I might just ask about concrete evidence for the asymptotics of $\lambda_1(\Lambda^\perp(A))$. While my interest in that is influenced by the recent paper, whether or not that's true I'm pretty interested in it at this point (although not interested enough to start computing some short vectors myself)
Random question, but it's usually said that symmetric ciphers are not based on any hardness problem, unlike most asymmetric cryptography. Why couldn't the security of a symmetric cipher be thought of as coming from the difficulty of solving a set of multivariate polynomial equations? If an easy technique is found that renders said problem trivial, every symmetric cipher would be broken by an XSL-like algebraic attack.

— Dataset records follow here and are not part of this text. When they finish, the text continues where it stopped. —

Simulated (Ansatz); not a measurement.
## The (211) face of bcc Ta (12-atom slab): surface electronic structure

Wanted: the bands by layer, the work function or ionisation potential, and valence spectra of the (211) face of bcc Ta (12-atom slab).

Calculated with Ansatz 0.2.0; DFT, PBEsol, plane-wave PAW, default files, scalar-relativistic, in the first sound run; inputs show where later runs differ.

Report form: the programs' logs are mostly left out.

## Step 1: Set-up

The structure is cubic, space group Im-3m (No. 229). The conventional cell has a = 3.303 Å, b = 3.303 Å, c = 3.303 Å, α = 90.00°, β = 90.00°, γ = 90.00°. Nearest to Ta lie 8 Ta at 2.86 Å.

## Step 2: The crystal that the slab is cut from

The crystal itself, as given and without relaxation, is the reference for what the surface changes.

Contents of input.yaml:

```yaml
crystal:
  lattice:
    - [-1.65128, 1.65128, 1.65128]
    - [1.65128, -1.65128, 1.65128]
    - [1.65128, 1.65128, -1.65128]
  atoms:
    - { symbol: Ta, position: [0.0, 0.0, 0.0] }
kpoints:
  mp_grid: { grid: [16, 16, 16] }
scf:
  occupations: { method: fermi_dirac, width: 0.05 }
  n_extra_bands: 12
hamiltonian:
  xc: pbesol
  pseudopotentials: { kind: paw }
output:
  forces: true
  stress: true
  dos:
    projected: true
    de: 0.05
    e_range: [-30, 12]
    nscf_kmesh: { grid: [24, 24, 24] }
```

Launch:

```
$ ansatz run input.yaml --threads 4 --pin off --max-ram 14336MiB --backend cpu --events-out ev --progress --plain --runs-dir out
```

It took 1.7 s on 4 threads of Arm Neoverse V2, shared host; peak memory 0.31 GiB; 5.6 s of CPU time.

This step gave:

@forest You are thinking about it the wrong way round. What you are saying would mean "If there exists a secure symmetric cipher, then solving systems of multivatiate polynomial equations is hard on average." But that doesn't help you to determine whether secure symetric ciphers exist. You want the opposite "If solving systems of multivatiate polynomial equations is hard, then there exists a secure symmetric cipher."
@FutureSecurity possibly, but this is no reason to worry as we generally encourage answers to not be fundamentally modified but instead a new answer to be posted
The major revision part is still bad. He didn't learn what part was incorrect in that short time. I wouldn't credit him for revising because I don't think it came about from intellectual honesty.